The Starz original series Da Vinci’s Demons is not a bad show. In fact, in many ways, it is a unique production from the cable network and David Goyer (Man of Steel).
However, these are the days many are referring to as the new golden years of television. Whether you agree with that sentiment or not, you must admit that television has more to offer than ever before. For a show to truly stand out, it must be better, more dramatic and offer greater artistic worth than the other offerings out there. Da Vinci’s Demons: The Complete First Season, now available on Blu-ray and DVD, falls just a bit short to recommend.

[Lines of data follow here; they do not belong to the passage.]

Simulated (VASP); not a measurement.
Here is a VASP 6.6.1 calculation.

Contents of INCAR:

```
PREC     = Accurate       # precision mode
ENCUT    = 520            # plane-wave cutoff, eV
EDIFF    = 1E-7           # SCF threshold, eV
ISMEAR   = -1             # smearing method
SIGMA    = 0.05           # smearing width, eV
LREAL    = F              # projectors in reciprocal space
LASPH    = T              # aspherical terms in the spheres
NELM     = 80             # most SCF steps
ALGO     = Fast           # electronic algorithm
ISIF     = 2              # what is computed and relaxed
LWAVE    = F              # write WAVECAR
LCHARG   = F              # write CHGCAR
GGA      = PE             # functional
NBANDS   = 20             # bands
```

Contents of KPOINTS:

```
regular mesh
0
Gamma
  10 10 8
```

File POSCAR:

Tom Riley stars as Leonardo Da Vinci. He’s an artist, a free thinker and a genius (the show tells us this time and time again). He seeks to discover new things and absorb as much knowledge as he can. He’s also on a search for his mother whom he can’t remember. There’s also a lot of politics to do with Rome and the Catholic Church here, but that all gets just a bit complicated and messy.
What’s good about Da Vinci’s Demons is its depiction of the main character. Clearly, this is a fantasy version of the man, and the producers are having their fun, but we are in on it. Riley keeps the show pleasurable because he is incredibly charismatic and convincing as this unconvincing character. Goyer and company play with history and make Da Vinci just ridiculous enough to be fun. The show shines when it focuses on Da Vinci and his invention or new escapade to conquer a thrilling task.
Beyond that, however, Da Vinci’s Demons is rather disappointing. As I said before, the politics get far too complicated and rather cliched pretty fast. It reaches a point where every episode we get to watch bad guys standing around toting their diabolical plans together. All that is missing is the evil cartoon laughs.
Demons is also embarrassingly obvious in its writing and presentation of its central themes. The whole idea of the show is freedom of knowledge. Da Vinci wants to plow his way to new ideas, but forces in power see it as unconventional and strange and seek to stop him.
To play out this theme for audiences, Goyer actually creates a secret society of dudes that is trying to release all the knowledge in the world to people. There’s some secret book or something plus a secret room with all the knowledge of the universe or some such junk like that, and the Catholic Church is suppressing it all so they can control what people know and do not know.
It’s pretty amateurish stuff for the guy that helped write The Dark Knight trilogy. Other than its obviousness, however, DaVinci’s Demons can be a fun and unique show.
One of the cooler aspects to the series is the look. Goyer directs the first two episodes and he brings a unique style to the way he shows DaVinci solving problems. The show becomes part animated as we go inside his mind. It’s a neat trick that never feels hokey.
Still, Da Vinci’s Demons is too much of a mixed bag to recommend especially when you consider the other higher quality series’ awaiting you on television. Despite a charismatic central performance and unique look and feel, Demons is too obvious and cliche for its own good.
The DVD set includes plenty of episode commentaries, deleted scenes and a few features on the look and themes of show.